Two cards in a series entitled, "Les Bonnes Manières." To the left, we see proper etiquette when riding the metro and bus.


*On a more positive note--compared to my experiences in Japan, there are sidewalks here! And ones large enough to allow several individuals to pass each other with little to no fear of getting one's personal space imposed upon.


*Cultural programs are plenty--and my favorite of the season is "Nocturnes." Different museums grant access until 10pm or midnight each Thursday until mid-December. I found myself rather fortunate to have chosen the Bellvue museum my first week in town. Upon my arrival to the museum doors, I was presented with free entry and a flashlight. The former needs no explanation; the latter--well, let's just say that I would never turn down the opportunity to explore a museum in the dark. Since childhood, I have always wanted to be trapped in a museum over night, free and able to explore exhibits as I please. And though I did not have quite the same liberties as I dreamt before, my inner child was quite satiated.

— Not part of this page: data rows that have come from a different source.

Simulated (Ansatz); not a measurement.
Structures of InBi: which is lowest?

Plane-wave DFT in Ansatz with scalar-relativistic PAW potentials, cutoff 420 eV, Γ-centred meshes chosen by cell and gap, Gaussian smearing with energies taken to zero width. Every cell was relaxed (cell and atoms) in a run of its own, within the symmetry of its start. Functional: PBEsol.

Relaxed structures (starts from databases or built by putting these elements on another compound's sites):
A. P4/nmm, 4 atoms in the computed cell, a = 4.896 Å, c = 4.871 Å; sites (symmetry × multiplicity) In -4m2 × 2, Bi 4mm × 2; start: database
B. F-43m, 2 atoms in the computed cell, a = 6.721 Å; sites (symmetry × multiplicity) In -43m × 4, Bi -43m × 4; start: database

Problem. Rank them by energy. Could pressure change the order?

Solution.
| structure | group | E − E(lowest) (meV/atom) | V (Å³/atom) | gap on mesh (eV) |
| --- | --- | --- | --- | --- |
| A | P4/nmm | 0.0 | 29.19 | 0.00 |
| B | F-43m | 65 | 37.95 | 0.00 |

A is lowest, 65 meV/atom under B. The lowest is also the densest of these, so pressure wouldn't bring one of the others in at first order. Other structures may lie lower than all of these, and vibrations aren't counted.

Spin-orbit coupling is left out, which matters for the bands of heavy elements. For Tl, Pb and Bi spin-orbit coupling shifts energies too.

*And my, have I seen a return to childhood in recent days! In yet another impressively creative approach to museum design, the free BIP exhibition at the Place Royale set my heart ablaze. I stumbled into an unassuming white-washed room and there I found models of buildings and sites famous to Brussels--all plush, light-weight, and eager to be rearranged at my choosing.


Imaginative oral history exhibit at BIP. Each umbrella houses a speaker from which to listen.

Another focus on the auditory experience. Each droplet(?) plays various recordings of people, music, sounds, etc.

That seems sufficient enough for my first week. More photographs later to come.